LECTURE 2

Films: Le Voyage dans La Lune (A Trip to the Moon) (Georges Méliès)

The Great Train Robbery (Edwin Porter)

Some Terms

Realism: An approach that holds films should be as realistic as possible

Formalism: An approach which stresses form and structure rather than realism

foregrounding making somethign noticed. Sometimes called "marking" or "marked"

title The words that occur (usually at the beginning of a film) that list the title of the film and the people involved.

intertitle Words that appear between shots (usually in silent films) which give information about what a person is saying or where the events are ahppening.

subtitle Words that appear, usually at the bottom of the screen, which serve as translations for in language's being spoken in the film that the general audience probably doesn't speak. Foreign films are often subtitled (as opposed to "dubbed") and scenes in which characters speak in a language the audience is not likely to know are subtitled.

montage There are three basic meanings to the word. D.W. Griffith used a "thematic montage; there is a "Hollywood montage" and "montage" as used with refenerce to the Russian filmmaker Eisenstein. (see below) FILMS: GREAT TRAIN ROBBERY AND TRIP TO THE MOON

Early developments in flm included including special effects exploiting certain aspects of film that couldn’t be done in other media

Cutting: airplane launch
Shots from moving train and boat
Shots panning in Moscow

More were to come!

Three early pioneers: Lumière Brothers, Auguste and Louis; Georges Melies; and Thomas Edison

The Lumière Brothers Often credited as the "fathers of the motion picture were not, although they introduced the world to the medium. THey patented their camera in 1895. Their films are largely documentary - workers leaving a facotory, the arrival of the train at a station and so on. Augustin Le Prince invented a motion picture camera and projector in 1888 perfecting in by 1890. This projector may have been he first to use sprockets and sprocket holes in the film to transport it through the aparatus.
Le Prince shot films in 1888 and may be more properly the father of the medium.

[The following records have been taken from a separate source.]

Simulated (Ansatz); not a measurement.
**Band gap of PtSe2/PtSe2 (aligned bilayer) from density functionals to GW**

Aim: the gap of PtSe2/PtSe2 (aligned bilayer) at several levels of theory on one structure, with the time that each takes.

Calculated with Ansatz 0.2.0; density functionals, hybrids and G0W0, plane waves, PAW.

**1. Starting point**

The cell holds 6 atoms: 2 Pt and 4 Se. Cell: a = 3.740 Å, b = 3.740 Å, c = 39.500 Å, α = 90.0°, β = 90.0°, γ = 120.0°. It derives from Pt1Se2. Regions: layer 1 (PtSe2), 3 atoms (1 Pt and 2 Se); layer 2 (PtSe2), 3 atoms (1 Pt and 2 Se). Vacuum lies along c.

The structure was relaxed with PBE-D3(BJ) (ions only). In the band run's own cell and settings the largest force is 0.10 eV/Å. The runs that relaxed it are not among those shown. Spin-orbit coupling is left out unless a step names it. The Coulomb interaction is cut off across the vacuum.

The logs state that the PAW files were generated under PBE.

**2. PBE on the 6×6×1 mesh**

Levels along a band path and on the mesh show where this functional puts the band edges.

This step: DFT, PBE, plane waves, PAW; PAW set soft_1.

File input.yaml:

Edison may have been working on something akin to motin picture cameras and projectors in 1888 as well, but so it as an adjunct to his phonograph.He recorded on wax cylinders. He delegated the project to an assistant named William Kennedy Laurie Dickson who started to work on 35mm film.

The Edison comapny's first film Fred Ott's Sneeze was made by Dickerson and is often recognized as the first motion picture film. George Méliès saw the Lumière Brothers' 1895 screening of their films. He would patent his own camera and then walked arounf the streets of Paris filmimg everything he saw. One day his camera jammed. He stopped the camera, cleared the gate and continues filming. When the film ws processed, he discovered something amazing. A bus and hearse were traveling on the street and in the seconds that the camera was stopped the hearse "replaced" the bus and in effect the bus transformed into the hearse! Méliès had always been interested in magoc and the apparent "magic" of the event appealed to him.
His films became wild special effcts of transformations and appearances and disappearance unlike anything ever see, In a sense, the documentary appraoaches of the The Lumière Brothers contrasts with the fantastic of Méliès and leads to two schools of thought about film called REALISM and FORMALISM. Méliès very interested in "film magic". Film could do things easily not possible on stage.

Reversing the film and having things go backwards produces a kind of Screen magic - Wall goes up and down Méliès also began to work on artificially arranged scenes - that is the construction of a story line rather than just photographing what was thre (even though some of this was mildly narrative). His 1899 film Cendrillon (Cinderella) is his first with some 20 pre-arranged scenes. His films became very theatrical, using costumes and scenery, but were more than documentation of plays.

He still played with special effects in these films with people being decapitated and then refastening their heads back on their bodies

Then in 1902 he produced the film for which he is most remembered: Le Voyage dans la lune (A Trip to the Moon) a major work which took more than 3 months to film and cost an amazing 10,000 francs - an unheard of sum in those days for a film. The film contains some memorable scenes with which virtually all film goers are familiar.

In 1902 Edwin S. Porter produced a film which overshadowed Méliès most ambitious film: The Impossible Voyage which toured the solar system. Audiences were apparently getting tired of the fantasy approach and Porter's film The Great Train Robbery dealt with a non fantistical subject. It also includes a remarkable "close up" in which a figure fires a pistol directly at the camera. This was so popular that the sequences was often shown before and after the film.What is particulalry interesting is not only that this may be the first close up, but that it is so detatched from the rest of the film

Montage

The word "montage" is used to describe three different things.

1. D.W. Griffith and the "thematic montage". This refers to the idea that in a single film there were multiple stories all linked with a similar theme. This occurs most obviously in his film Intolerance where thre difererent stories are told in three historical periods all linked by the same theme: intolerance.

2. In Russia there were developments with a film maker named Eisenstein who was experimenting with editing in new and novel ways. His interest is in what happens when scenes are "contextualized" and "recontextualized" The same scene may take on different meanings when justaposed with others. Einsenstein was interested in the way in which putting one shot up against another might alter the meanings of the shots

Eisenstein had 5 different kinds of montage:

a. metric - the shots are of equal length
b. rhythmic - the shots keep a rhythm or are "cut" on an action
c; tonal - the shots maintain the same emotional tone
d. overtonal - comnines all of these
e. intellectual: a kind of visual metaphor in which shots are juxtaposed to add meaning.
3. The Hollywood montage generall refers to a sequence of overlapping shots that revolve around a single idea. The visuals that open Sunrise are all images of people leaving on vacation.